This page is no longer maintained — Please continue to the home page at www.scala-lang.org

Best choice for asynchronous lazy map / cache in Scala?

9 replies

Mon, 2010-03-08, 17:03

Matthias

Joined: 2010-03-08,

Hi,
I have a typical use case:- An object offers map-like access to other objects which I will call values, in a key/value manner.- Those values are static and could in theory be generated on the fly each time they are requested. - In practice, generating the values can be so resource consuming that caching them is a requirement.- The cache must be thread safe.
My first try was to use a
new HashMap[X,Y] with SynchronizedMap[X,Y]
and then call "getOrElseUpdate". However, this approach has several problems.
Problem 1: Every access that causes a value to be generated will block all other threads trying to access values.Problem 2: The thread that generates a value is on the map's monitor. This can cause deadlocks when at least two maps of this kind are involved, and if those can be inter-dependent.
Currently, I am just about to write my own map trait for these kinds of use cases. I just want to ask you if you have a better idea. Is there any type which I can use that already does that? - I know, there are probably many many Java class libraries out there that provide that kind of functionality. But I don't really want to include a huge library with god-knows-how-many-classes just for such a relatively simple use cases. I'd rather write that trait by myself. But hey, maybe I missed a type in the basic Scala library that I could use, or someone has made such a type that I could easily integrate in my project without having to adapt a huge library.
Just to give you a brief idea of what I am going to do: I will create a trait that is similar to SynchronizedMap. However, it does not simply synchronize every single access to the map. Those accesses that might block a thread (because they trigger a value generating process) will behave like this:
- Get a generator thread for the requested key, or create one if it does not exist.- If the generator thread already existed, join with it, waiting for it to finish, and after it finished return the value that it generated. - If the generator thread did not yet exist, start it, wait for it to finish, and return the value that it generated.
It is very important that the last two steps (waiting for the generator) do not keep the monitor (i.e., synchronize on) the map. When done this way, thread deadlocks cannot happen.
I've written similar classes in Java already, but I'd like to do it again in Scala. Unless anyone can point me to a good already existing implementation, that is.
Thanks! Madoc.

Mon, 2010-03-08, 17:17

#1

ounos

Joined: 2008-12-29,

Re: Best choice for asynchronous lazy map / cache in Scala?

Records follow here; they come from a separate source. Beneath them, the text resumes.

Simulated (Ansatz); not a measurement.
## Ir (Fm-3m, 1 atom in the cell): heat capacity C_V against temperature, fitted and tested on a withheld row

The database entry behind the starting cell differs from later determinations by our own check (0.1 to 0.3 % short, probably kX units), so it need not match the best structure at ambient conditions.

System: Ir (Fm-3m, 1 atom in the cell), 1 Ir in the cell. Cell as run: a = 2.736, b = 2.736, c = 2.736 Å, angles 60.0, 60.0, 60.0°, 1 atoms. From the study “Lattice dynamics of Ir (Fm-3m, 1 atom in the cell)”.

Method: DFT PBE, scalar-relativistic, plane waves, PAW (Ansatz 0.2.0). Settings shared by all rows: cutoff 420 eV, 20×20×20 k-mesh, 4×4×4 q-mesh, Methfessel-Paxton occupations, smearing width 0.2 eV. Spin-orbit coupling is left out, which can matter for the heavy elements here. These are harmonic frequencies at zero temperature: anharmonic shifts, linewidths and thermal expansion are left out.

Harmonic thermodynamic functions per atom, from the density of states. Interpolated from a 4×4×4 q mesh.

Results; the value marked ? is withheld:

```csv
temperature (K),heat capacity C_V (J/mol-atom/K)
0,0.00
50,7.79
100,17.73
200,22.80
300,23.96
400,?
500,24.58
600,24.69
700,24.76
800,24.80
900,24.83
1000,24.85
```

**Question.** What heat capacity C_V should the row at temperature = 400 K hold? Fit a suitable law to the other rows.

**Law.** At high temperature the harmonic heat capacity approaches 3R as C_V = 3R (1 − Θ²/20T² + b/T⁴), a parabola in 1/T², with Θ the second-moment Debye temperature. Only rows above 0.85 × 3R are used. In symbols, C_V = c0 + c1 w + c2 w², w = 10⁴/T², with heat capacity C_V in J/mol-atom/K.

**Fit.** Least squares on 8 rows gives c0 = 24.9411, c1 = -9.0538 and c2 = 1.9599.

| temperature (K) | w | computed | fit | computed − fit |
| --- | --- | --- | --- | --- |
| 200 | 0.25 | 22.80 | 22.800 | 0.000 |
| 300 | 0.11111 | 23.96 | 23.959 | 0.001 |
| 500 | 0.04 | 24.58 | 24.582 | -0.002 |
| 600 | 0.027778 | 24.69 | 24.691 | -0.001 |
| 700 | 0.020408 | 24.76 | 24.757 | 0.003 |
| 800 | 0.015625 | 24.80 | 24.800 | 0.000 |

As far as I know, the best async lazy map in scala is...the MapMaker of google collections: http://code.google.com/p/google-collections/
Lets not forget that a selling point of scala is the ability to leverage existing java libraries, instead of having to rewrite everything. Why not spend the time building something new?

Dimitris
2010/3/8 Matthias <madocdoyu [at] gmail [dot] com>

Hi,
I have a typical use case:- An object offers map-like access to other objects which I will call values, in a key/value manner.- Those values are static and could in theory be generated on the fly each time they are requested. - In practice, generating the values can be so resource consuming that caching them is a requirement.- The cache must be thread safe.
My first try was to use a
new HashMap[X,Y] with SynchronizedMap[X,Y]
and then call "getOrElseUpdate". However, this approach has several problems.
Problem 1: Every access that causes a value to be generated will block all other threads trying to access values.Problem 2: The thread that generates a value is on the map's monitor. This can cause deadlocks when at least two maps of this kind are involved, and if those can be inter-dependent.
Currently, I am just about to write my own map trait for these kinds of use cases. I just want to ask you if you have a better idea. Is there any type which I can use that already does that? - I know, there are probably many many Java class libraries out there that provide that kind of functionality. But I don't really want to include a huge library with god-knows-how-many-classes just for such a relatively simple use cases. I'd rather write that trait by myself. But hey, maybe I missed a type in the basic Scala library that I could use, or someone has made such a type that I could easily integrate in my project without having to adapt a huge library.
Just to give you a brief idea of what I am going to do: I will create a trait that is similar to SynchronizedMap. However, it does not simply synchronize every single access to the map. Those accesses that might block a thread (because they trigger a value generating process) will behave like this:
- Get a generator thread for the requested key, or create one if it does not exist.- If the generator thread already existed, join with it, waiting for it to finish, and after it finished return the value that it generated. - If the generator thread did not yet exist, start it, wait for it to finish, and return the value that it generated.
It is very important that the last two steps (waiting for the generator) do not keep the monitor (i.e., synchronize on) the map. When done this way, thread deadlocks cannot happen.
I've written similar classes in Java already, but I'd like to do it again in Scala. Unless anyone can point me to a good already existing implementation, that is.
Thanks! Madoc.

Mon, 2010-03-08, 17:37

#2

Dave Griffith

Joined: 2009-01-14,

Re: Best choice for asynchronous lazy map / cache in Scala?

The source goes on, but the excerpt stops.